Daniels and Bianchi grieved their discharges in union arbitration hearings; both were represented by union agent Donald Man’. Marr and Bianchi were longstanding political rivals within the union, having run against each other for office six times and having twice appeared before a union master to settle campaign disputes. Notwithstanding their apparent enmity, when at the end of the arbitration hearing the committee asked Bianchi whether the union had represented him properly and fully, Bianchi answered in the affirmative. Bianchi states in his briefs on appeal that he did so because he wanted to return to work without further delay. Without stating its reasoning, the arbitration committee denied both Daniels’s and Bianchi’s grievances and upheld their discharges from Roadway.

Bianchi then filed unfair labor practices claims against Roadway and the union in a private lawsuit before a federal district court. The jury found in favor of Bianchi on his DFR claim, 1 but this Court reversed, granting Roadway’s motion for judgment as a matter of law. See Bianchi v. Roadway Exp., Inc., 441 F.3d 1278, 1279 (11th Cir.2006) (per curiam). We reasoned that Bianchi had waived any claim that Marr represented him in bad faith by failing to raise it before the arbitration committee.
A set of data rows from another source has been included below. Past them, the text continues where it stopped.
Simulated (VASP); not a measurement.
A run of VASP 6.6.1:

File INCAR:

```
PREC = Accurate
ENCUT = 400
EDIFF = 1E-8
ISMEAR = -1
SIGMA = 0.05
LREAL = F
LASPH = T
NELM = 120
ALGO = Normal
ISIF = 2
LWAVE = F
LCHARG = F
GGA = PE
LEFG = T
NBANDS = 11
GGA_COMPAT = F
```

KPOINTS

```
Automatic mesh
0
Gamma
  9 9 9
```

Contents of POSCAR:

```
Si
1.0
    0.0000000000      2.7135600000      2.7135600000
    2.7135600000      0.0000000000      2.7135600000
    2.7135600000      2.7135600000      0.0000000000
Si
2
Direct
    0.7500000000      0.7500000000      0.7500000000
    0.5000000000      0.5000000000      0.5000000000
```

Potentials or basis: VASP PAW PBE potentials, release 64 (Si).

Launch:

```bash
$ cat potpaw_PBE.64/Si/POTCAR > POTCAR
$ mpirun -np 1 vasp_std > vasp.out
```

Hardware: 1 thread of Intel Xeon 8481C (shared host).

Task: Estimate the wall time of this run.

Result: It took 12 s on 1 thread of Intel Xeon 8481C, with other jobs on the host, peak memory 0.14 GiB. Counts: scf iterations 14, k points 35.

The General Counsel then filed before the NLRB an unfair labor practice complaint against Roadway and the union, asserting that Bianchi was wrongfully discharged on the basis of protected union activities and that the union breached its DFR towards Bianchi during his grievance proceedings. In March 2008, the ALJ dismissed the DFR claim against the union and upheld Bianchi’s discharge from Roadway. On review, the NLRB (1) affirmed the ALJ’s conclusion that issue preclusion did not bar the General Counsel from as *840 serting a breach of the DFR as a basis for declining to defer to the arbitration results; (2) affirmed the ALJ’s findings that the arbitration results were not the product of a fair and regular proceeding and that Roadway violated section 8 of the NLRA by discharging Bianchi; and (3) reversed the ALJ’s finding that the union had not breached its DFR toward Bianchi. Accordingly, the NLRB awarded Bianchi seven years of backpay and ordered Roadway to reinstate him. Roadway and the union now petition for review of the NLRB decision.

STANDARD OF REVIEW

We must accept the NLRB’s findings with respect to questions of fact if they are supported by substantial evidence on the record considered as a whole. See 29 U.S.C. § 160(e). “Substantial evidence is more than a mere scintilla. It means such evidence as a reasonable mind might accept as adequate to support a conclusion.” Fla. Steel Corp. v. NLRB, 587 F.2d 735, 745 (5th Cir.1979) (citations omitted) (internal quotation marks omitted). While this Court will not act as a mere enforcement arm of the NLRB, see BE & K Constr. Co. v. NLRB, 133 F.3d 1372, 1375 (11th Cir.1997) (per curiam), we will not substitute our own judgment for the NLRB’s choice between two reasonable positions. See Universal Camera Corp. v. NLRB, 340 U.S. 474, 488, 71 S.Ct. 456, 95 L.Ed. 456 (1951).

DISCUSSION

The threshold question is whether issue preclusion operates to bar the General Counsel from pursuing its DFR claim against Roadway in light of this Court’s ruling in Bianchi, 441 F.3d 1278, that Bianchi waived it. For issue preclusion to apply, both cases must involve the same parties or their privies. See EEOC v. Pemco Aeroplex, Inc. (“Pemco”), 383 F.3d 1280, 1285 (11th Cir.2004). Whether a party is in privity with another for purposes of issue preclusion is a question of fact that we review for clear error. Id. We have noted that the requirement of privity is “particularly important where the party in the second action is a governmental agency reposed with independent statutory power to enforce the law and having independent interests not shared by a private party.” Id.

Congress vested the General Counsel with the independent authority to enforce the NLRA. See 29 U.S.C. § 153(d). Similarly, section 10(a) of the NLRA states that the NLRB’s authority to prevent unfair labor practices “shall not be affected by any other means of adjustment or prevention that has been or may be established by agreement, law or otherwise....” 29 U.S.C. § 160(a). Further, the NLRB has independent interests— while Bianchi’s interest is in seeking reinstatement and damages for the personal harm resulting from his discharge, the NLRB represents the “public[’s] interest in effectuating the policies of the federal labor laws, not the wrong done the individual employee” when “fashioning unfair labor practice remedies.” Vaca v. Sipes, 386 U.S. 171, 182 n. 8, 87 S.Ct. 903, 17 L.Ed.2d 842 (1967). To put it another way, the NLRB’s interest is in protecting the workforce as a whole by pursuing remedies that will deter future unfair labor practices.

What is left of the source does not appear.